Every block in Automate is either an action or a decision. Action blocks carry out a task: adjust a volume level, send a message, play a sound, or fetch data from the internet. Decision blocks check whether a condition is true and route the flow in different directions depending on the answer. This is similar to how you can use logic in Tasker to set multiple conditions, but Automate visualizes the “YES” and “NO” paths as physical lines.

The colored dots on each block are how you wire them together. A blue GO or OK dot on one block connects to a blue IN dot on the next. Decision blocks also show colored outcome dots, such as a green YES and a red NO, each of which can branchto a different path. You connect them by pressing and holding a dot, then dragging the line that appears over to the target dot on another block.

A canvas, some blocks, and a short learning curve

Building your first flow is easier than you think it should be

The flow I built does one thing very well: it monitors my location and, when I arrive at a specific spot, drops my ring volume to 50 percent. When I leave, it resets the volume right back to 100. The whole flow has four blocks, takes about five minutes to assemble, and has not required a single manual adjustment since I turned it on.

To build it, I tapped “+” on the canvas, opened the Location category in the block menu, and added a block called Location at? This is a decision block, so it arrives on the canvas with a YES dot and a NO dot branching from it. Tapping the block opens its settings screen, where a prominent button reads Pick location on map. Tapping that launches a map view where you drop a pin on your target location.

Once you save it, the block displays the coordinates directly on the canvas, confirming it knows exactly where to watch. In the Proceed dropdown at the top of the settings screen, I selected “When changed,” which tells the block to pause and wait until my location status relative to that point actually shifts, rather than constantly checking and draining the battery.

With the location block placed and configured, I opened the block menu again, this time expanding the “Camera & Sound” category, and added an “Audio volume set” block. This block lets you dial in a specific volume level and choose which audio stream it affects: Ring, Music, Alarm, Notification, Text-to-Speech, and several others.

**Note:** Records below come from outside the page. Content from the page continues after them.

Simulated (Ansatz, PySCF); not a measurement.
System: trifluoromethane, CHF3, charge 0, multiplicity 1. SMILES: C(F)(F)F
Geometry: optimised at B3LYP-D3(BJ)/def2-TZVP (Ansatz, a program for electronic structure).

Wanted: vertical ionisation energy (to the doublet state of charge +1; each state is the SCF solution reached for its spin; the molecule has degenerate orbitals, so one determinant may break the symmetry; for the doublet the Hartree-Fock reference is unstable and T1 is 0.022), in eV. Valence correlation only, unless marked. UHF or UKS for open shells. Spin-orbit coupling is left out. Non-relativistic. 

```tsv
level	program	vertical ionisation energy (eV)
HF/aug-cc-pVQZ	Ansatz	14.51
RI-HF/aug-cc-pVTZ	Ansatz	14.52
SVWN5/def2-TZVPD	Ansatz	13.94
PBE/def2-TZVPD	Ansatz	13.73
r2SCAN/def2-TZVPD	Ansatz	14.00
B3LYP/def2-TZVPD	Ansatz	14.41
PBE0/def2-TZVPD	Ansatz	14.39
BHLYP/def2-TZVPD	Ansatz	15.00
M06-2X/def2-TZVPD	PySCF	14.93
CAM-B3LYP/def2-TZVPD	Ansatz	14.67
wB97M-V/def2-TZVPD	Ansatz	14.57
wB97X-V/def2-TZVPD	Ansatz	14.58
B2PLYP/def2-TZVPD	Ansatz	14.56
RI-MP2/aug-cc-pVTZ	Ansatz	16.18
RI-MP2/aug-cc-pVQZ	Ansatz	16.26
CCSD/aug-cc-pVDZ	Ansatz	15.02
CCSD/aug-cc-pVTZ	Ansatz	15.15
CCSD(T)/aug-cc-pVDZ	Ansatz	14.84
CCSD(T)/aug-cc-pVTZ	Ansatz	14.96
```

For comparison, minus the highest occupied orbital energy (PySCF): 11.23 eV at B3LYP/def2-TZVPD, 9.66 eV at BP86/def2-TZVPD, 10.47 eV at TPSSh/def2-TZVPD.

I set one instance to Ring at 50 percent for the YES path (when I’m at the location), and a second instance to Ring at 100 percent for the NO path (when I’m not). I dragged the YES dot from the location block to the IN dot of the 50 percent volume block, and the NO dot to the IN dot of the 100 percent block. Then I looped both volume blocks back to the IN dot of the location block, so the flow keeps monitoring in a continuous cycle rather than running once and stopping.

Once the canvas looked right, I tapped the back arrow to leave the editor, which brought up the flow’s detail screen. This screen shows a START button, a STOP button, and a section called Privileges that lists all system permissions the flow needs to run. For this particular flow, I checked “access location in the background,” “change your audio settings,” “access Do Not Disturb settings,” and “ignore battery optimizations.” Automate is transparent about what each permission enables, and nothing gets checked without your deliberate tap. Before hitting START, the app also prompts you to give the flow a title. I named mine “Reduce ring volume at work.”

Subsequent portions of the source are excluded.